I understand, this would be a very naive approach, thanks for the little
explanation.
Le 29/10/2024 à 11:06, Chris Jones a écrit :
On 29 Oct 2024, at 9:34 am, Fabien Auréjac <fabien.aure...@gmail.com>
wrote:
But this suggest me another question, do macports binaries upload
from my computer the results of the compilation that happened, to
help the community in later installations ?
No, that does not happen and is absolutely not something we would want
for many reasons. There are dedicated resources for these builds, see
e.g.
build.macports.org <https://build.macports.org/waterfall>
<https://build.macports.org/waterfall>
<https://build.macports.org/waterfall>
Le 29/10/2024 à 10:28, Fabien Auréjac a écrit :
Thank you, I was not aware of this. Excuse me for the mistake, I'm
quite new to language compilation concepts.
Le 29/10/2024 à 10:23, Chris Jones via macports-users a écrit :
On 29/10/2024 1:11 am, Fabien Auréjac wrote:
Hello, after upgrading to Sequoia, all worked flawlessly without
need of anything, but when I tried to update macports via port
selfupdate, it asked for a migration.
All seems to be working well, but I'm quite surprised about the
time it takes... for 500+ ports, more than 8 hours of compilation
on a macMini M1, and it's not finished...?

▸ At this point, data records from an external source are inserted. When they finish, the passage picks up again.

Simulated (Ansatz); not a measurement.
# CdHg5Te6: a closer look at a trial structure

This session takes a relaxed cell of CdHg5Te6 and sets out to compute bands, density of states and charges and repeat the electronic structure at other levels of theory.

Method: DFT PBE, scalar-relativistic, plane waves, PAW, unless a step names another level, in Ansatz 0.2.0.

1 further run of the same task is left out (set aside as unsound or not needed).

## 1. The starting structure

On Sonoma compiling seemed to be really faster... Is this due to
the process of migration ?
Or is it a regression of performance due to some sort of macOS
performance or security clamping ?
You are comparing Apples with Oranges... Currently there are no
binary tarballs for any ports on macOS15 with arm, as the buildbot
has not yet been commissioned. So consequently you have to build
everything from source which obviously takes a lot longer than a
binary install. macOS14 arm does have binary tarballs.